People of the Same Quality
I had a very good friend in college that was the same quality as I was. She was a Sagittarius and I am a Pisces, both Mutable signs (Tech signs). We had a lot of similarities. We were both in the school of engineering, both enjoyed studying together, both liked going to night clubs together, loved sports, and had many in depth conversations about life. I also found her very attractive. I loved her very much, but we never dated nor did I see us ever getting married.
The problem that we had was that I looked forward to family life. Like the feminine sign that I am (Pisces), I looked forward to getting married, having children, and having that house with the white picket fence. Like the masculine sign that she was (Sagittarius), she did not necessarily want children. She did not want to be tied down. She wanted to be able to get up and take a trip whenever she wanted.
I remember going to a restaurant that I liked with her. I felt very comfortable there, but she felt very uncomfortable there. After a while, she found out what it was. She said “Every table has Mom, Dad, Grandma, Grandpa, and the kids at it.” It was everything that I liked, but she didn’t.
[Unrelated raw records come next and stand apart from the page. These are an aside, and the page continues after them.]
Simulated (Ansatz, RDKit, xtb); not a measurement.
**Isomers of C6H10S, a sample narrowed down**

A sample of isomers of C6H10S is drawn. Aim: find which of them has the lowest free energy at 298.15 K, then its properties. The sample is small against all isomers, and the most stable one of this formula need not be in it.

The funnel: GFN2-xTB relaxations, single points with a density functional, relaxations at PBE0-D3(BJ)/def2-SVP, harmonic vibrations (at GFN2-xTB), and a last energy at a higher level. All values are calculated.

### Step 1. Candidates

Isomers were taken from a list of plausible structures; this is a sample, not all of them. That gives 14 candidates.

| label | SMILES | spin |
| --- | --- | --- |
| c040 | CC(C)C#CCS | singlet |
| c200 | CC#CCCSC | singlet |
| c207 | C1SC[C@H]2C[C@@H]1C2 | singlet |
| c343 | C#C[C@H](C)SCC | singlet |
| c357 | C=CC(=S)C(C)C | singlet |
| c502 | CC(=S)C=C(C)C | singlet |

You can see how this type of difference could be a challenge for a couple. Yes, qualities have a lot of similarities that could lead to strong relationships like my friend and I, but the differences are not complementing. Does this mean that they can not work? No. The first thing to realize is that you do have a lot of similarities, but you may be missing that spark that people of the same elementsee. The second thing is that you need to get past your differences.
When my first marriage ended in divorce, my requirements for my next wife were different. I had two wonderful children from my first wife that I have custody of almost 50% of the time. Divorce is a horrible thing for children. There are some nice things about it for the adults though. First, I found that when the kids were with me, I gave them a lot more attention. You tend to appreciate things more when your time is limited. The second nice thing is that every other week you do not have kids. This means you can go to parties, go on trips, play more sports, and other things that people without kids can do.
I decided that I did not want to have any more kids with my next wife. I wanted to maintain my “Best of both worlds” lifestyle. I also did not think that it would be fair to my children to have kids with another person.
I decided that a person like my Sagittarius friend from college would be perfect for me. I ended up marrying a Sagittarius that was even better than my friend from college. Meeting my wife goes beyond astrology though. I’m convinced that meeting her was pure magic. I could write a whole book about how much I love her. It would be a romance novel though.
My wife never wanted to have her own children. When we first met, and before she knew that I had children, she told me that she did not want to have children. She thought that it would be nice to have instant children, but she did not want to go through the pain of child birth and that diaper phase. She turns out to be an absolutely fantastic stepmother to my children.
The Sagittarius not being so family oriented was a problem before, but it was later a desirable trait. This is an example of a difference that is not complementing being overcome. The point is that people of the same quality could form great relationships. On the same note, people of the same quality could be a disastrous relationship.